Lane died of a stroke at the Holly in 1940, in what is now known as the Houdini Séance room. Katherine died in 1945 and the house became "a multi-family home, then it was a home for the elderly and lastly it was altered into a jumble of small apartments." The Lane family finally sold the house in 1955 (to the guy who created Yamashiro); it remained in limbo until Truth or Consequences writer Milt Larsen and his brother William finally took it over and turned it into a club for magicians (this was a dream of their father's, a guy who sounds like he'd be pretty cool to know).

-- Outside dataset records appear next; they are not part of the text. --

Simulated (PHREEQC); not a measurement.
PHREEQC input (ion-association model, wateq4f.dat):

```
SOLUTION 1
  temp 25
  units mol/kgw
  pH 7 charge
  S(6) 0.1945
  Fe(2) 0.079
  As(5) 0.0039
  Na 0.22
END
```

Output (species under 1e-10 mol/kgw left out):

The mansion has all kinds of new features since Lane's day: secret doors and panels, of course, but also street lamps along the driveway that once ran along Venice's Victoria Pier, cast iron frieze work from the Masonic temple on Wilshire, dining room paneling from Sunset's demolished Norma Talmadge Building, and chandeliers from the first Bullock's department store (in Downtown). So over its history the house has involved turn-of-the-century land investment, mid-century weirdness, Old Hollywood, TV writers, secret societies, the occult, and Bullock's--might be one of the most LA places in LA.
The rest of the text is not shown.